No-one wanted to see people die at a football match ever again.
And although the report found failure of police control was the main reason for the tragedy at Hillsborough, standing was outlawed completely.
It totally revolutionised English football. Terraces were demolished. New stadiums were built.
After a couple of years, standing was reintroduced for League One and Two clubs, but was still firmly outlawed in the top two divisions. That was, until last month.
Pete and the other campaigners backed the 1989 Taylor Report. But they disagreed with the standing ban.
The report said that standing was not intrinsically unsafe. But there was understandably a lot of emotion attached to what happened at Hillsborough.
“And I think the, you know, over the course of the campaign, we became better at campaigning. We definitely, you know, got the message through better. We understood the importance of working as a partner, around the table with the football authorities rather than standing on the outside shouting at them for doing the wrong thing, which for a lot of years, we did.
But also just the conversation changed, people started to get it and and and also standing never went away. I think that’s one of the important things as well, that the longer it went on the more, it was obvious that people were always gonna stand and we were, we had the worst of both worlds.

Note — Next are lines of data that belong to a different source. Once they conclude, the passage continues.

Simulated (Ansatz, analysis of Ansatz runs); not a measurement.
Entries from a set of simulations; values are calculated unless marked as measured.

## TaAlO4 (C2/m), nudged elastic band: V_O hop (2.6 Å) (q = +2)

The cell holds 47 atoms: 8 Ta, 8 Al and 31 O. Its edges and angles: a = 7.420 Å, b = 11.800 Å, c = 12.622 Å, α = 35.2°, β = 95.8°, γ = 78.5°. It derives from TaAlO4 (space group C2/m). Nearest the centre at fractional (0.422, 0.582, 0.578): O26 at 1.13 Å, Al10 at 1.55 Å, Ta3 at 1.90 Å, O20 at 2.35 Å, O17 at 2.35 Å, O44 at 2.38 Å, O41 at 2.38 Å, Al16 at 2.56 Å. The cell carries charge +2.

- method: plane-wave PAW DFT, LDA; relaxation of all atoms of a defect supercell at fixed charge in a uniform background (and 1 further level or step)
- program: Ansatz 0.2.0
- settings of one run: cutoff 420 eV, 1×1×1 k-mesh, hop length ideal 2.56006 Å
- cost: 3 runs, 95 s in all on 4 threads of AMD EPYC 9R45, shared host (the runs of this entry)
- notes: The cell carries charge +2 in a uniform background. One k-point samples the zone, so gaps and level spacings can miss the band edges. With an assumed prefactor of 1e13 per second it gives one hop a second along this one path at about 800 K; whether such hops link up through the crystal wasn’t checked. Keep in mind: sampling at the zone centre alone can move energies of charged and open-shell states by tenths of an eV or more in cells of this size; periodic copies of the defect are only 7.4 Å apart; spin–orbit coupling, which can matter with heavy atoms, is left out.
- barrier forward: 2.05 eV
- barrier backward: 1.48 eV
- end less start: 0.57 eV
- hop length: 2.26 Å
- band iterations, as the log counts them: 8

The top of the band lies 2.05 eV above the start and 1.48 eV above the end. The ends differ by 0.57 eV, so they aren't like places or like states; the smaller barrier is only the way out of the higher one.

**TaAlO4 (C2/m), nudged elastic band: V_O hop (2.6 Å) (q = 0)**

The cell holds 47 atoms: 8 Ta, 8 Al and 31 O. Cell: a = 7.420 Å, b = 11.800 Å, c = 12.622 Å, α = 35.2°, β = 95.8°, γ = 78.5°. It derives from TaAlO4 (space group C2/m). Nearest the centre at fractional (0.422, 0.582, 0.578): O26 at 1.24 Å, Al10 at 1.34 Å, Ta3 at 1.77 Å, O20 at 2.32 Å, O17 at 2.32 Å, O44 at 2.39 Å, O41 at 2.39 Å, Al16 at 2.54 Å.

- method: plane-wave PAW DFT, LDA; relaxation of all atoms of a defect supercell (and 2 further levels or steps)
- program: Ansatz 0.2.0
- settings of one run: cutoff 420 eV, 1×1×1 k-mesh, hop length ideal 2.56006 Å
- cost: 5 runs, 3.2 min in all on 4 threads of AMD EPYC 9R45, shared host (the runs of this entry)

People were still standing, but we weren’t able to manage it safely and properly because… because it was a big secret because everybody pretended, it didn’t happen because it was against the law and they couldn’t stop it.”
Pete Daykin, Football Supporters Association
As Pete says, fans were standing anyway.
But it was uncontrolled, unregulated… and it was still illegal.
So the FSA’s argument that making standing legal would lead to increased safety began to make more sense. The supporters campaign became evidence-based, and advances in technology such as CCTV in stadiums began to sway public opinion.
But they still had to change the law and that’s a mammoth task.
“And then I think that the other thing that we learnt is just how hard it is to change the law in this country. The actual practicality of changing laws is… is ridiculously difficult. We got all excited when MPs put an early day motion on the House of Commons and start standing…
Oh, we think we get standing back and people are agreeing with them. And we’re like yeah, brilliant! And there was a vote, they all voted for and it was like, yeah, great. This is brilliant! And then, we’re like, right, what happens now expecting, you know, that it to be on TV on Monday and the law changed on Tuesday, and, and the response we got back as well.. well, nothing, it’s just like an early day motion. It’s just really just, it’s just a chat, really.”
Pete Daykin, Football Supporters Association
After 32 years the FSA has finally achieved what they set out to do and so much more too. They’ve learned how to run a very long and difficult campaign. And how to work with organisations instead of just butting heads with them.
“That has happened because of a decade and a half of effective, campaigning and relationship building between supporters…not just the FSA, but, you know, alongside the FSA between supporters groups and, you know, the Premier League, the Football League, the Sports Ground Safety Authority, the Police, DCMS, you know, a bunch of different people.
The FA… a bunch of different people who all are together involved in running the game in this country and I think that can only be a good thing because the the more the supporters voice is heard in the you know, in the halls of the people that make the decisions and the louder that voice is… and the better it’s understood and the more it’s listened to… the more say we’re going to have in the game and the better it’s going to be for everybody in the long run.”
Pete Daykin, Football Supporters Association
Pete says that the FSA have learned a huge amount about themselves because of this campaign. They’re stronger for it.
And like he says, a strong organisation that gives football supporters a voice that is better for everyone in the long run.